The Willow Grove proves an absorbing and entertaining work in progress 

Engrossing New Play

Eight readers and 27 attendees were present for the free, staged reading of the 2009 Todd McNerney National Playwriting contest runner-up, The Willow Grove, by Walter Thinnes. (The contest is funded by an anonymous donation to the College of Charleston, and the reading is a part of the prize.) Set in a small Southern town in the late 1990s, The Willow Grove is a family drama with a mysterious twist. It tells the haunting story of a family drawn together by the recent death of their father, a stubborn man so used to having his way that he's sticking around in the afterlife to see his funeral handled in the manner he wished.

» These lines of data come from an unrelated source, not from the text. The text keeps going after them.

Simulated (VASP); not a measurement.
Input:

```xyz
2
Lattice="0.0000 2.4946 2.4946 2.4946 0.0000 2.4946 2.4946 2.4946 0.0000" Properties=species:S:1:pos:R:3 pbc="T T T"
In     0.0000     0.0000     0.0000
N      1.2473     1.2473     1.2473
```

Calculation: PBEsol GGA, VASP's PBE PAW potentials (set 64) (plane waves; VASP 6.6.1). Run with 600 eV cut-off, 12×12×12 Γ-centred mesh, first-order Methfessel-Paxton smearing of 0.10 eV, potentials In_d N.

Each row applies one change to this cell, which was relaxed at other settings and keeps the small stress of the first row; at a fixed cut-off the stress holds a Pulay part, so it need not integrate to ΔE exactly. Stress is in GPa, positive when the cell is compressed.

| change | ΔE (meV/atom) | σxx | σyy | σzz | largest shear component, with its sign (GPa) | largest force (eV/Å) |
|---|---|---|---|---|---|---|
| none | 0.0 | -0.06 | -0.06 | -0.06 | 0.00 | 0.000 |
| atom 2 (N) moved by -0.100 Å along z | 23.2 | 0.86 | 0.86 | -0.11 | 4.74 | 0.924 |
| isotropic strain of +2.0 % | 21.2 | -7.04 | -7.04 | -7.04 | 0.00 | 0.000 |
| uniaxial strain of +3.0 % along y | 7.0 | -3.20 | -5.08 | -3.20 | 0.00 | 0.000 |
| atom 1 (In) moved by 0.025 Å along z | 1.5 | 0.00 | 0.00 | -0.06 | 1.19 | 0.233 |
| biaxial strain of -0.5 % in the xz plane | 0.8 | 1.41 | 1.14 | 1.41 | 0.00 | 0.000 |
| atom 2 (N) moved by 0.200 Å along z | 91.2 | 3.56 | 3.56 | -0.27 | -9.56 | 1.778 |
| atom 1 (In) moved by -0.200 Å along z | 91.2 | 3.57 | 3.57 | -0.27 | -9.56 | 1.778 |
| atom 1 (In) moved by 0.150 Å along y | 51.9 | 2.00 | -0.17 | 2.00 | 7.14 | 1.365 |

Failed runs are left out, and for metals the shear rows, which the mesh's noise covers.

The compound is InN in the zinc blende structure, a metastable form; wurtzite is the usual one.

Howard Logan was the local sheriff for four decades, and he continues to bark out his orders from the great beyond to his daughter Margaret — the only character on stage who can hear and interact with him. As neighbors and family arrive, Margaret, who has been her ailing father's caretaker for the last several years, makes the arrangements to have her father buried that night under a grove of old willow trees on the family property.

This may seem like a logical last wish from a dying man, but from the beginning Margaret seems like a woman with a secret, and playwright Walter Thinnes subtly maintains the suspense. As family members reminisce about Howard, we come to understand the old Sheriff better — but the plot thickens when the audience learns that the willow grove is the last place on earth the old man wished to be buried. And it turns out that sweet, aging Margaret is actually bent on revenge.

The character of Margaret really shines, no doubt in part to the skillful reading of College of Charleston alumni and adjunct faculty member Glenda Byars. But the dialogue from Howard comes across as repetitive and wooden. It's a difficult challenge to make the conversations between father and daughter work without the whole concept seeming contrived, and the balance hasn't quite been struck yet. However, sibling rivalry creates appropriate humor, and as Margaret begins to tell her story, the secret unravels into a darker story of murder, mistaken identity, and tragic racism. Though the play ends on a rather eerie note that feels quite different than the world in which the play originated, it felt worthwhile and absorbing, and the setting and family dynamic echoes the smash hit play August: Osage County.

This was playwright Walter Thinne's first script after spending years as an actor and stage manager, and it will be interesting to see if the play gets the opportunity to blossom on stage.